In this blog post, we address two topics that have recently dominated the media: on the one hand, neural networks and Artificial Intelligence (AI), and on the other, social media platforms such as Facebook, X, and others.
Processing graph-structured data with neural networks
To represent social networks mathematically, graphs are often used. Graphs are a field of discrete mathematics and theoretical computer science, offering diverse ways to represent various types of data. For example, in addition to social networks, they can also model telecommunications networks, chemical compounds like molecules, or connections in the brain. Their applications are thus quite versatile.
To process graph-structured data with neural networks, we need a neural network adapted to this type of data. The Graph Attention Network (GAT) builds upon the foundations of Graph Neural Networks (GNNs) and their advancements, such as the Graph Convolutional Network (GCN). The aim is to extract information about individual nodes within the graph and learn their properties to enable automatic node categorization. In this approach, the properties of all nodes in a neighborhood are weighted equally. However, this is not always meaningful, as some nodes may be more important in a relationship than others. To address this, the Graph Attention Network uses what is known as an attentional layer. But before delving into the theory behind the network, let’s first look at the dataset we want to train it on.
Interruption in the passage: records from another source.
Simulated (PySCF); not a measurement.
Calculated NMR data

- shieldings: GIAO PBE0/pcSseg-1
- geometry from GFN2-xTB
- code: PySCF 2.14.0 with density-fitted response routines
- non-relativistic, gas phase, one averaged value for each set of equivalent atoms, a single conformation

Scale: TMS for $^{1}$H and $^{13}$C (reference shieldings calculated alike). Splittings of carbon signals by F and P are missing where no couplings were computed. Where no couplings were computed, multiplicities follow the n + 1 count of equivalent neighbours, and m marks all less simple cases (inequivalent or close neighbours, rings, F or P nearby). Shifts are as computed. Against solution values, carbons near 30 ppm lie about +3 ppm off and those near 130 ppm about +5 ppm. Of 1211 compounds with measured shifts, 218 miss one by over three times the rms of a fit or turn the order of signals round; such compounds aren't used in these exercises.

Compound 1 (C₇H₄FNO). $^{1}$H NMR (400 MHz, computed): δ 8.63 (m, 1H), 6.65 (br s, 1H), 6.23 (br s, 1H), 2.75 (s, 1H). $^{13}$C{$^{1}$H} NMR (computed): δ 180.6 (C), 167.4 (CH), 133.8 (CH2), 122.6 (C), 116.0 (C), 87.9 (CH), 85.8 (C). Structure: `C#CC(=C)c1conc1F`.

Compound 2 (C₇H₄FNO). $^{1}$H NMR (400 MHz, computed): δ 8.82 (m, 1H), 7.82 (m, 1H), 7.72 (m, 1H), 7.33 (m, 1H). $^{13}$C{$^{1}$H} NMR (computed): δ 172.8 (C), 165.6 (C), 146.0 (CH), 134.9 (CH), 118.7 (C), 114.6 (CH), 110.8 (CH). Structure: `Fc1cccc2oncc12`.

A look at the training datasets
Social networks like Facebook and X consist of massive amounts of data and continue to grow daily. The personal data of users is protected and cannot be easily used. Therefore, we will use smaller datasets as stand-ins to explain how GAT works. For this purpose, we select the publication networks Cora and CiteSeer. Both datasets are frequently used as examples in the literature, allowing us to compare the obtained results with other studies.
The datasets each consist of a graph that represents a publication network. The graph nodes represent publications, and the (undirected) edges represent the citations between the respective articles. Each node also has a feature vector that indicates whether a word from a given vocabulary is present in the publication (1) or not (0). Additionally, the nodes are assigned to a specific class corresponding to the thematic domains of the publications. This is summarized in the following table:
Dataset | Cora | CiteSeer |
Classes | 7 | 6 |
Nodes | 2708 | 3327 |
Edges | 5278 | 4552 |
Features | 1433 | 3703 |
All the edges shown in Figure 1 are equally weighted. However, this does not always reflect reality accurately, so we want to assign higher weights to important edges and lower weights to less significant ones. This leads us directly to the neural network.
The Graph Attention Network
To express the variable weighting described above in numerical terms, we use the so-called self-attention method. This method, also used in natural language processing (NLP), is based on a normalized attention coefficient. The input to the Graph Attention Network consists of various feature vectors, while the output consists of higher-order feature vectors, which in our case correspond to the classes of the nodes. The attention coefficient is calculated as the product of the feature vectors and the weight matrix of the neural network. To make it comparable within a neighborhood, the coefficient must be normalized.
The normalized attention coefficient generated during the forward pass (the computation of the network’s output) provides a numerical value for the importance of a node relationship. However, this value can vary from calculation to calculation. To achieve a more accurate estimate, we calculate it multiple times. The number of calculations is referred to as attention heads. The results from individual heads are combined when in a hidden layer of the network. This must be considered when determining the size of the hidden layer (the hidden neurons layer, which is not observable during training). The number of desired neurons must be multiplied by the number of attention heads. In the final output layer, the average of the attention heads’ results is computed. Since the self-attention mechanism does not require information about the graph’s structure itself, the GAT can also be applied to inductive datasets that remain unseen during training. However, for simplicity, we limit ourselves in this example to transductive datasets, which are observable during training.
Training the Graph Attention Network
The network still needs to be trained. Without training, its output would look as shown in Figure 2. Nodes would be assigned to classes randomly and without any discernible structure.
To prevent the model from overfitting to the training data, we use an early stopping mechanism. This halts the training if the best validation result achieved so far is not surpassed within a predetermined period. Once the network is trained, the test results appear as shown in Figure 3.
The various nodes have now largely been correctly assigned to their respective classes. The average classification accuracy of the GAT across 100 runs on the different datasets is shown in the following table.
Model | Cora | CiteSheer |
GAT | 80,5 ± 0,65% | 67,9 ± 0,90% |
It can be observed that our model performs better on the Cora dataset than on CiteSeer. One reason for this is that CiteSeer contains nodes with no neighbors, whereas Cora only includes nodes with a degree ≥ 1.
Outlook and conclusion
We demonstrated how a Graph Attention Network is structured and can be applied. By leveraging the normalized attention coefficient, the network can specifically learn important node connections in a graph, achieving better results than traditional methods. As an example, the GAT was trained on the Cora and CiteSeer datasets, and the results were presented. Since GATs can be applied to inductive datasets, they are well-suited for analyzing large graphs that remain unseen during training, such as those found in social networks. For this reason, the application domain of GATs is particularly broad, making them a valuable Machine Learning tool not only in research but also in industry.